# How will you integrate ? int(dx)/(1+x^4)^2

Jul 9, 2017

$\int \frac{\mathrm{dx}}{{x}^{4} + 1} ^ 2$

= $\int {x}^{- 8} \frac{\mathrm{dx}}{{x}^{- 4} + 1} ^ 2$

= $\frac{1}{4} \cdot \int {x}^{- 3} \cdot 4 {x}^{- 5} \cdot \frac{\mathrm{dx}}{{x}^{- 4} + 1} ^ 2$

= $\frac{1}{4} \cdot {x}^{- 3} \cdot {\left({x}^{- 4} + 1\right)}^{- 1} - \frac{1}{4} \cdot \int \left(- 3\right) \cdot {x}^{- 4} \cdot \frac{\mathrm{dx}}{{x}^{- 4} + 1}$

= $\frac{1}{4} \cdot {x}^{- 3} / \left({x}^{- 4} + 1\right) + \frac{3}{4} \cdot \int {x}^{- 4} \cdot \frac{\mathrm{dx}}{{x}^{- 4} + 1}$

= $\frac{1}{4} \cdot \frac{x}{{x}^{4} + 1} + \frac{3}{4} \cdot \int \frac{\mathrm{dx}}{{x}^{4} + 1}$

= $\frac{1}{4} \cdot \frac{x}{{x}^{4} + 1} + \frac{3}{8} \cdot \int 2 \cdot \frac{\mathrm{dx}}{{x}^{4} + 1}$

= $\frac{1}{4} \cdot \frac{x}{{x}^{4} + 1} + \frac{3}{8} \cdot \int 2 {x}^{- 2} \cdot \frac{\mathrm{dx}}{{x}^{2} + {x}^{- 2}}$

= $\frac{1}{4} \cdot \frac{x}{{x}^{4} + 1} + \frac{3}{8} \cdot \int \left(1 + {x}^{- 2}\right) \cdot \frac{\mathrm{dx}}{{x}^{2} + {x}^{- 2}} - \frac{3}{8} \cdot \int \left(1 - {x}^{- 2}\right) \cdot \frac{\mathrm{dx}}{{x}^{2} + {x}^{- 2}}$

= $\frac{1}{4} \cdot \frac{x}{{x}^{4} + 1} + \frac{3}{8} \cdot \int \left(1 + {x}^{- 2}\right) \cdot \frac{\mathrm{dx}}{{\left(x - {x}^{- 1}\right)}^{2} + 2} - \frac{3}{8} \cdot \int \left(1 - {x}^{- 2}\right) \cdot \frac{\mathrm{dx}}{{\left(x + {x}^{- 1}\right)}^{2} - 2}$

= $\frac{1}{4} \cdot \frac{x}{{x}^{4} + 1} + \frac{3}{16} \cdot S q r t \left(2\right) \cdot A r c \tan \left[\frac{x - {x}^{- 1}}{2} ^ \left(\frac{1}{2}\right)\right] - \frac{3}{16} \cdot S q r t \left(2\right) \cdot A r c \sinh \left[\frac{x + {x}^{- 1}}{2} ^ \left(\frac{1}{2}\right)\right] + C$

= $\frac{1}{4} \cdot \frac{x}{{x}^{4} + 1} + \frac{3}{16} \cdot S q r t \left(2\right) \cdot A r c \tan \left[\frac{{x}^{2} - 1}{x \cdot S q r t \left(2\right)}\right] - \frac{3}{16} \cdot S q r t \left(2\right) \cdot A r c \sinh \left[\frac{{x}^{2} + 1}{x \cdot S q r t \left(2\right)}\right] + C$

#### Explanation:

1) I divided denominator and numerator of integrand with x^8

2) I decomposed numerator for resembling derivative of denominator.

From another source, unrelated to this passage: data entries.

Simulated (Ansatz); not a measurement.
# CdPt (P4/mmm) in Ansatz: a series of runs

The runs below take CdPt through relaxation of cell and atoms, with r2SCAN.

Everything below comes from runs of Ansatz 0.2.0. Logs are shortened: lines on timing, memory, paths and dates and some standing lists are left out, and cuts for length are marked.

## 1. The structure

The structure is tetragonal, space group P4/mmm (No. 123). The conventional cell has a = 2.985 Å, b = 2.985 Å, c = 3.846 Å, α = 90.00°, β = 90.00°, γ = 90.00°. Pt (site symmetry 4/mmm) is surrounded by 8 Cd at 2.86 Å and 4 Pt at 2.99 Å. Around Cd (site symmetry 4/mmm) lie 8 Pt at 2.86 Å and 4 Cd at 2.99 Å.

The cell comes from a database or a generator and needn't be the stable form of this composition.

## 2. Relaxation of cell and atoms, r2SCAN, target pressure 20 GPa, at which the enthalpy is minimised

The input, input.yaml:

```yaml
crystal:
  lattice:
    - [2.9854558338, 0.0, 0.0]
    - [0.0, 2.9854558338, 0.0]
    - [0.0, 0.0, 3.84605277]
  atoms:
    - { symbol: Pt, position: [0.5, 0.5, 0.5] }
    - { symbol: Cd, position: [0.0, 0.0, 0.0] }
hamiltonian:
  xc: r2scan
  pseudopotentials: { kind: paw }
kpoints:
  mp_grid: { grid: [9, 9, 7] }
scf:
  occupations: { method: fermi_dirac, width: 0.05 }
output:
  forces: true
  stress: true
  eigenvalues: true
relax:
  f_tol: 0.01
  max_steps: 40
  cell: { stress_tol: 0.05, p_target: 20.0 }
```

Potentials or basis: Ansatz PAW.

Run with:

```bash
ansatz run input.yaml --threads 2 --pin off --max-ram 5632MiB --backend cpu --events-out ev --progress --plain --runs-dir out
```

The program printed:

3) I used partial fraction

4) I expanded fractions with x^4

5) I started to decompose second integral by multiply and divide with 2

6) I divided denominator and numerator of second integrand with x^2

7) I decomposed second one for resembling denominators of them at forms of ${u}^{2} + {a}^{2}$ for u=$x - {x}^{- 1}$ and ${u}^{2} - {a}^{2}$ for u=$x + {x}^{- 1}$

8) I integrated decomposed them.

9) I rewrote results.